Identoba, a nonprofit LGBT-rights group in Georgia, organized a demonstration in 2012 to mark the International Day against Homophobia and asked police in Tbilisi to provide protection during the march given the level of hostility toward gays and lesbians in the former Soviet nation.

The march was marred by counter-demonstrators from two religious groups that vastly outnumbered the 30 people who came out to support Identoba. Initially, the counter-protesters launched verbal assaults at the marchers, calling them "faggots," "perverts" and "sinners."

Things took a violent turn when the religious groups blocked the marchers, encircled them and began physically assaulting them - while the Tbilisi police stood by and watched.

At one point, some of Identoba's members begged officers for help, only to be told that the officers weren't part of the patrol and that it wasn't their duty to intervene.

Police eventually arrested four of the marchers, a move the Georgian government would later claim was to protect them from the counter-protesters.

Identoba and 13 others filed criminal complaints, calling for an investigation of the police officers' inaction and the prosecution of members of the religious groups. Eventually, only two of the counter-protesters were charged for disturbing the peace - and fined the equivalent of $51 each.

But after officials in Tbilisi stonewalled demands by the LGBT group and its members for a full investigation, they took their case to the European Court of Human Rights claiming inhuman and degrading treatment, discrimination and constitutional violations of their rights to expression and assembly.

On Tuesday, a seven-judge panel of the Strasbourg-based court found for Identoba and 13 individuals on all their claims.

Citing widespread homophobia in Georgia, the court said that the violence and threats perpetrated by the counter-protesters - which also included shouted death threats just before the physical assaults began - rose to the level of degrading and inhuman treatment under the human-rights treaty.

The court also noted that the Georgian government does not dispute that the marchers were the target of hate speech, and that the nation's criminal law considers discrimination on the grounds of sexual orientation and gender identity an "aggravating circumstance in the commission of an offense."

"The court therefore considers that it was essential for the relevant domestic authorities to conduct the investigation in that specific context, taking all reasonable steps with the aim of unmasking the role of possible homophobic motives for the events in question," the court wrote in its 26-page opinion. "The necessity of conducting a meaningful inquiry into the discrimination behind the attack on the march was indispensable given, on the one hand, the hostility against the LGBT community and, on the other, in the light of the clearly homophobic hate speech uttered by the assailants during the incident.

"The court considers that without such a strict approach from the law enforcement authorities, prejudice-motivated crimes would unavoidably be treated on an equal footing with ordinary cases without such overtones, and the resultant indifference would be tantamount to official acquiescence to or even connivance with hate crimes," the court continued.

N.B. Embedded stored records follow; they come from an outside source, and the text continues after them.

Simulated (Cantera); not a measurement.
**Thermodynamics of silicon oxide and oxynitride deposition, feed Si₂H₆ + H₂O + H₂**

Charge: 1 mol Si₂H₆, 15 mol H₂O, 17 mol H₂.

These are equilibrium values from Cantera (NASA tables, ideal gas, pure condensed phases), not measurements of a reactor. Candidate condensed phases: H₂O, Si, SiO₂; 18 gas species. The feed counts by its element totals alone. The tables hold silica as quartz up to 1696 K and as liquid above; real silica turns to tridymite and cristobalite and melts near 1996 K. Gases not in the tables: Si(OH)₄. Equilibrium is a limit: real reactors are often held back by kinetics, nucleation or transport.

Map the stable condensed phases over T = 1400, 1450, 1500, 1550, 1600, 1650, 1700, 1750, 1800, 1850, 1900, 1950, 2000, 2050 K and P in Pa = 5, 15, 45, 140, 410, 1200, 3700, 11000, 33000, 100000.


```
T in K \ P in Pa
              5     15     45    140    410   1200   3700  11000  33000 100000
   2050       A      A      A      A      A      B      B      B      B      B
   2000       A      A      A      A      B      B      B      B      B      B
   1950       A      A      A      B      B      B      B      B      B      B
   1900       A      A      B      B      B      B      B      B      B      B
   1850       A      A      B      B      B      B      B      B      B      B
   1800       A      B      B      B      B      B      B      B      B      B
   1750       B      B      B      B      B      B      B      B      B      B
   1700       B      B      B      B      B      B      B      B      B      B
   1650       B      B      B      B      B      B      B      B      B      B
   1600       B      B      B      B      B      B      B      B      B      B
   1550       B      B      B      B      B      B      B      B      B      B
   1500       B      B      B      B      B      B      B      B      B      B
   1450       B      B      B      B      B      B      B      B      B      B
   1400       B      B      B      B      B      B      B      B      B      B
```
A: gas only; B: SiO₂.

As for the lackadaisical police response at the march itself, the court said authorities should have known the situation would end up in violence and deployed more officers to begin with.

"However, the limited number of police patrol officers initially present at the demonstration distanced themselves without any prior warning from the scene when the verbal attacks started, thus allowing the tension to degenerate into physical violence," the court wrote. "By the time the police officers finally decided to step in, the applicants and other participants of the march had already been bullied, insulted or even assaulted. Furthermore, instead of focusing on restraining the most aggressive counter-demonstrators with the aim of allowing the peaceful procession to proceed, the belated police intervention shifted onto the arrest and evacuation of some of the applicants, the very victims whom they had been called to protect."

These failures by law enforcement also led to violations of the group's right to expression and assembly, the court concluded.

The court ordered Georgia to pay the 13 individuals sums ranging from $2,270 and $4,540, and Identoba $1,700 in damages.

Identoba noted on its website last week that the Georgian government has informed the group it cannot not guarantee the group's safety for the upcoming International Day against Homophobia remembrance - May 17 - unless it scraps plans for a march and confines themselves to the parking lot of the Holiday Inn in Tbilisi.

Meanwhile, the Georgian Orthodox Church - one of the two religious groups that assaulted Identoba members in 2012 - has said it will mobilize 200,000 people to occupy every public area in Tbilisi the entire weekend to block any observance of International Day against Homophobia, including the Holiday Inn parking lot.

The church has the government's support to do so, Identoba said.

"The state has given up on adequately punishing perpetrators of May 17, 2012," the group said on its website. "Furthermore, it is simply unable to prevent violence that is announced in advance. State agencies are unceremoniously and openly linked to the Orthodox Church, and in 2015 they are not even trying to hide their reliance on the violent church to make basic human-rights decisions, including the ability of social groups to exercise constitutionally guaranteed rights."

"Georgia is now a theocracy," the group added.